By the time you read this, most of the controversy surrounding the Rolling Stone magazine cover photograph of the Boston bomber will most likely have died down. But if you were at the beach for the last three weeks and missed it, let me fill you in with the basics.
In the most recent issue of Rolling Stone magazine, the editors decided to do a story on Boston Marathon bomber Dzhokhar Tsarnaev. The theme of the article is how the bomber started off growing up as real cool kid, and eventually, somehow, things went very, very wrong.
They used an older photo of Tsarnaev looking swimmingly handsome, happy, shiny and clean cut--taken long before he became the evil, terrorist killer who destroyed so many lives in Boston on that fateful day.
and Another Thing…
The decision to put this positive "celebrity" photograph on the cover (even though the article itself was very well written) backfired, causing a tremendous outpouring of disappointment, anger, hurt and an eventual Rolling Stone boycott in many stores and newsstands across America--especially in New England.
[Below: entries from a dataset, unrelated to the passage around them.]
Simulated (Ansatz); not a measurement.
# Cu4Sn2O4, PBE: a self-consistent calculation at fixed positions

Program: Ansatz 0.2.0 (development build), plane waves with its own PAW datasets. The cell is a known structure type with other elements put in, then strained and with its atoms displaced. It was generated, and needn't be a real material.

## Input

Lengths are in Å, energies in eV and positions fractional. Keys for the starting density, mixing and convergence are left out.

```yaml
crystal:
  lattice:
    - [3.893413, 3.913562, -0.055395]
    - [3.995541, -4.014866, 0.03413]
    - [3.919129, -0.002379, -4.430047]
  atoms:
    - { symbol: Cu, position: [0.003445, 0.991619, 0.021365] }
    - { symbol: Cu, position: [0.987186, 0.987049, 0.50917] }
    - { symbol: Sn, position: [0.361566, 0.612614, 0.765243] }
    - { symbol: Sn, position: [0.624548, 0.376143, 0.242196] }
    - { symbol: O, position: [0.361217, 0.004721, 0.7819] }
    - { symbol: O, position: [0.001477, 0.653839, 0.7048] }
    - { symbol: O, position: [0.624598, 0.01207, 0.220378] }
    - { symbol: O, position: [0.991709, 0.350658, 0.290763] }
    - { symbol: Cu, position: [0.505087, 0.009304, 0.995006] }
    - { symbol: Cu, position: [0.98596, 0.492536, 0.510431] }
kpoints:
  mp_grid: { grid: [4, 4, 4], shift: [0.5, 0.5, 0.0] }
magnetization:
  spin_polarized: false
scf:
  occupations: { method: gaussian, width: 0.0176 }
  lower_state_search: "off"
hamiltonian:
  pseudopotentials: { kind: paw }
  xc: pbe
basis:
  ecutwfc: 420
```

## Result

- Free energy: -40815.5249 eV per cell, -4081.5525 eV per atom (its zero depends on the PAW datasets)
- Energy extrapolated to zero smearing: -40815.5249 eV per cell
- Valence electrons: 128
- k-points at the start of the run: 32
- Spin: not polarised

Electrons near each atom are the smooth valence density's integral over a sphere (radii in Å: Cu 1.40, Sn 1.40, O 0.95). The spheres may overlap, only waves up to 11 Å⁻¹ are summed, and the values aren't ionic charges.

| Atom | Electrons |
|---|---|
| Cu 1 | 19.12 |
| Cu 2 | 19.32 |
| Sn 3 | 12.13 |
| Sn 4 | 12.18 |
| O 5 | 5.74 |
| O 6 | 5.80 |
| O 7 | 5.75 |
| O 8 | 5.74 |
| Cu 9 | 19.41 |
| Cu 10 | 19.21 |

The issue at hand is a simple one to explain, but not as simple to ascertain as to whether it was the right or wrong decision.
On one side, many of the people who took offense were not complaining about the article itself--but about putting this flattering picture on the cover of a national magazine, which might be sending the wrong message. It might inspire and encourage other easily influenced, troubled souls who want their 15 minutes of fame to act out in a similar, horrific direction. Unfortunately, empirical experience tells us that this is probably a very realistic and justified concern.
The opposite point of view is that photos of villains (from Hitler to Bin Laden) have always appeared on national newspaper and magazine covers--and since Rolling Stone has expanded beyond music into hard news for decades now, the publication should not be singled out for printing the same photo that was previously in The New York Times and other publications.
Then there's the issue of censorship. Where do we draw the line? Should a publication that portrays a young killer as angelic and heroic on its pages be prevented from doing so by an official regulation?
Rolling Stone's decision to publish that cover photo may get more people to understand what happened to make Dzhokhar Tsarnaev turn bad. It may also sell more papers, or it could backfire with continued boycotts of the publication. How many advertisers they lose or gain and how many issues they sell or don't sell in the coming months will determine the answer to that question.
But God forbid that it should set off a series of copycat bombings for the thrill it'll getcha when you get your picture "on the cover of the Rollin Stone."